RICO class actions: District of New Jersey dismisses with prejudice federal RICO claims asserted by indirect purchasers
Takeaway: Class actions brought under federal RICO present significant risk, because they present the opportunity for certification of a nationwide class under a federal statute and the remedies provided under federal RICO – similar to federal antitrust remedies – include treble damages and attorneys’ fees. Accordingly, attorneys defending such class actions usually seek the dismissal of RICO claims at the earliest possible opportunity. A recent decision by the District of New Jersey in one of the “clean diesel/defeat device” series of class actions reinforces the principle that, because federal RICO was modeled on the federal antitrust laws (the Clayton Act), the “indirect purchaser” standing rule applies and will support the early dismissal of RICO claims by indirect purchasers.
In Rickman v. BMW of North America, Civ. No. 18-4363(KM) (JBC), 2020 WL 3468250, at *1 (D.N.J., June 25, 2020), over forty named plaintiffs filed a putative class action against BMW and Robert Bosch entities for their alleged participation in the “clean-diesel emissions scandal.” Their amended complaint asserted one claim under federal RICO and seventy-eight counts under the statutes and common law of various states.
But none of the named plaintiffs’ automobiles were purchased directly from BMW or Bosch (Bosch allegedly controlled the “defeat device” software). Rather, the named plaintiffs alleged that they purchased their cars from either a BMW dealer, a private party, or at auction. Moreover, the allegations showed that most of the cars were purchased on the secondary market and not from any authorized BMW dealer.
In Holmes v. Sec. Inv’r Prot. Corp., 503 U.S. 258 (1992), the Supreme Court held that because 18 U.S.C. § 1964(c) – the provision granting a private right of action under RICO – was modeled on the Clayton Act, federal antitrust principles govern civil RICO claims. In McCarthy v. Recordex Service, Inc., 80 F.3d 842 (3d Cir. 1996), the Third Circuit applied Holmes when it dismissed, for lack of standing, antitrust and RICO claims asserted by plaintiffs who were not the direct purchasers of allegedly overpriced photocopies.

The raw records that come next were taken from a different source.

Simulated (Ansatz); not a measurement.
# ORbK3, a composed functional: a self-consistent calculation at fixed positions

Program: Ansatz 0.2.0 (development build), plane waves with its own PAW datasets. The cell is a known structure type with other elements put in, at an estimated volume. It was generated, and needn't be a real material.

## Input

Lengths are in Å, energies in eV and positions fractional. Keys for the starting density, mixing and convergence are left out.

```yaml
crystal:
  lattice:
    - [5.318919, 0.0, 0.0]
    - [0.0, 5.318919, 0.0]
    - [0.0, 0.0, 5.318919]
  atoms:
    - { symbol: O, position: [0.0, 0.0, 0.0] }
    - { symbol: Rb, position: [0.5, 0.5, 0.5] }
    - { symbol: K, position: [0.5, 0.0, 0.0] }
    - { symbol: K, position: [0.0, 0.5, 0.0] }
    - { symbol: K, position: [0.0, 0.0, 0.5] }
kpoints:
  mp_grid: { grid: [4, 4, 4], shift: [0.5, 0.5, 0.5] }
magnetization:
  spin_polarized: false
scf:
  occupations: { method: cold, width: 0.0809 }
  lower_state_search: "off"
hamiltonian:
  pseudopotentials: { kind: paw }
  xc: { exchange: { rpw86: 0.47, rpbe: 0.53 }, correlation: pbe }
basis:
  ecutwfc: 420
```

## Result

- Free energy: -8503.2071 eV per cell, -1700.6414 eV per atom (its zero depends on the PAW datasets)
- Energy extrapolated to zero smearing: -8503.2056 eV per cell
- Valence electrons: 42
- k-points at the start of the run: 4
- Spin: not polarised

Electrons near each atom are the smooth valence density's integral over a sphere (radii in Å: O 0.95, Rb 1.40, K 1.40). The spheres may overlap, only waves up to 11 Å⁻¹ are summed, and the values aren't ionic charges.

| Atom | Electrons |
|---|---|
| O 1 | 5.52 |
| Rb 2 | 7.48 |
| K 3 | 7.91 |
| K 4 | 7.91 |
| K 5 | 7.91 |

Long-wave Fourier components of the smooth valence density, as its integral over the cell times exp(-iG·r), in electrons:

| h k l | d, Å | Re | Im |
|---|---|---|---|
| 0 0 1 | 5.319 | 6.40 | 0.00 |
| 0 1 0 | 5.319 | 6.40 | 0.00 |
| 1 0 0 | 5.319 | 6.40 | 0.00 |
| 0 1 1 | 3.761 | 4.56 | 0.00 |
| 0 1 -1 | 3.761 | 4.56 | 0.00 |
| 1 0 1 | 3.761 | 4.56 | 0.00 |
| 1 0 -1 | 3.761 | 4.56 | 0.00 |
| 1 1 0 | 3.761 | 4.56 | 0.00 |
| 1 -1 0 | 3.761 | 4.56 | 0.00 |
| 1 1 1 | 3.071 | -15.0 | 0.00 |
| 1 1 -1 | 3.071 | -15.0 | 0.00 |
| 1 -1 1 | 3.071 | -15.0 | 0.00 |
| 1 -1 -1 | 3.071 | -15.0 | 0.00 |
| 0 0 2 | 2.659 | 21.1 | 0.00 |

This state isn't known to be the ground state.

Applying the indirect purchaser rule, as applied in Holmes, McCarthy, and number of district court decisions in the Third Circuit (including several by the District of New Jersey), the district court dismissed the named plaintiffs’ RICO claims. 2020 WL 3468250, at *8-10. Further, because any further amendment would be futile, the district court specified that the dismissal was with prejudice. Id. at *17.
But because federal subject matter jurisdiction was not eliminated by the dismissal – the plaintiffs’ claims gave rise to both regular diversity jurisdiction as well as diversity jurisdiction under the Class Action Fairness Act – the plaintiffs were free to prosecute their seventy-eight claims under state law. Id. at *4. And the district court rejected all of the defendants’ challenges to the plaintiff state-law claims, deferring several arguments for later consideration at the class certification phase. Id. at *10-17.